Many governments, companies, organizations, and individuals are working to help limit global warming to 1.5°C by minimizing carbon footprints and reducing carbon dioxide emissions. But a new study warns that failure to reduce emissions across the board, including methane, hydrofluorocarbons, soot, and other short-lived climate pollutants will cause humanity to miss not only the 1.5°C goal but could also contribute to 2°C of warming by 2050.
The study, published Monday in the Proceedings of the National Academy of Sciences, outlined that short- and long-term actions must address both carbon and non-carbon emissions to prevent catastrophic warming.
The researchers used climate models to project global warming consequences with only decarbonization methods and found that a focus solely on carbon emissions actually led to an increase in warming. According to the study, a combination of emissions reduction strategies would keep warming below 2°C, while decarbonization only would lead to warming above 2.0°C by 2045.

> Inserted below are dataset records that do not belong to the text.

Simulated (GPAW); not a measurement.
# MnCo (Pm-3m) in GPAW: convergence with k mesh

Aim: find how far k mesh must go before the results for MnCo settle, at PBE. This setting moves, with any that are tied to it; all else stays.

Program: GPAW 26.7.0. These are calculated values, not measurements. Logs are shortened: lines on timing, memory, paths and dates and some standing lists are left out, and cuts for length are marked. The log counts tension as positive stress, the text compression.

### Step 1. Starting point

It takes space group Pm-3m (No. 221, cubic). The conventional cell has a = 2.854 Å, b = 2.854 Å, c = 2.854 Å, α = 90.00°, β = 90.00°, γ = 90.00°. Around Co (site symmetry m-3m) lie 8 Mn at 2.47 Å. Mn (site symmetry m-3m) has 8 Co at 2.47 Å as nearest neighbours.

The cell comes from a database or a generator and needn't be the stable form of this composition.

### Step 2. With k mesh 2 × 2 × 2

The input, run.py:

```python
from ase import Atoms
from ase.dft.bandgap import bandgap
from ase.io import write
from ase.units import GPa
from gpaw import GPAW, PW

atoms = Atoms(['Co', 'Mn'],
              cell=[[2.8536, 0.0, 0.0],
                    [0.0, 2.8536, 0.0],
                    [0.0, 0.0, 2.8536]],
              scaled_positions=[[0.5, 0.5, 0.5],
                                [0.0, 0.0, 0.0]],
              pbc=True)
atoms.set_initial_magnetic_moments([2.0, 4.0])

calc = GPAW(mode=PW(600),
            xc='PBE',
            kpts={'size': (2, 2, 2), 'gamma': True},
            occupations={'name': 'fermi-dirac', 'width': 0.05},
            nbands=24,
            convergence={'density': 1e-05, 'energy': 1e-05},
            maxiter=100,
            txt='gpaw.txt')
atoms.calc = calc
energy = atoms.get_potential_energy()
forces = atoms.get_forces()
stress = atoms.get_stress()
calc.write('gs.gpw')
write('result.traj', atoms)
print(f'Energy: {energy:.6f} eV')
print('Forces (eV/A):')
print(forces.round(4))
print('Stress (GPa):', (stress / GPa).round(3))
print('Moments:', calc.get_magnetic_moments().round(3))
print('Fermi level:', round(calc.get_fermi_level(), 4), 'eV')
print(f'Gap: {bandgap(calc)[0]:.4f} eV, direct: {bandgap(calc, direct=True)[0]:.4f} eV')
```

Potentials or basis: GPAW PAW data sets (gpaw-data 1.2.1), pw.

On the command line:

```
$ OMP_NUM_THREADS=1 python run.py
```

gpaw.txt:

This is not the first study to identify short-lived climate pollutants as a major problem. The UN Intergovernmental Panel on Climate Change’s 2018 report also noted non-carbon dioxide emissions as a contributor to warming.
“Non-CO2 emissions contribute to peak warming and thus affect the remaining carbon budget. The evolution of methane and sulphur dioxide emissions strongly influences the chances of limiting warming to 1.5°C,” the report explained. “In the near-term, a weakening of aerosol cooling would add to future warming, but can be tempered by reductions in methane emissions.”
A more recent report from the IPCC was less clear on the importance of reducing short-lived climate pollutants, focusing more on long-term warming and carbon emissions, despite rapid short-term warming influenced heavily by non-carbon sources. The study authors want to draw more attention to both short- and long-term warming as well as both decarbonization efforts and mitigation tactics for other greenhouse gases.
“If you’re going to pass one and a half degrees in 10 years, and then you are going to pass two degrees in about 25 years, that’s what we need to focus on,” said Veerabhadran Ramanathan, study co-author and an atmospheric and climate sciences professor at Scripps Institution of Oceanography, as reported by Inside Climate News. “We need to cut the short-lived pollutants so that there are no short-term catastrophes in the next 25 years, without losing track of the long term.”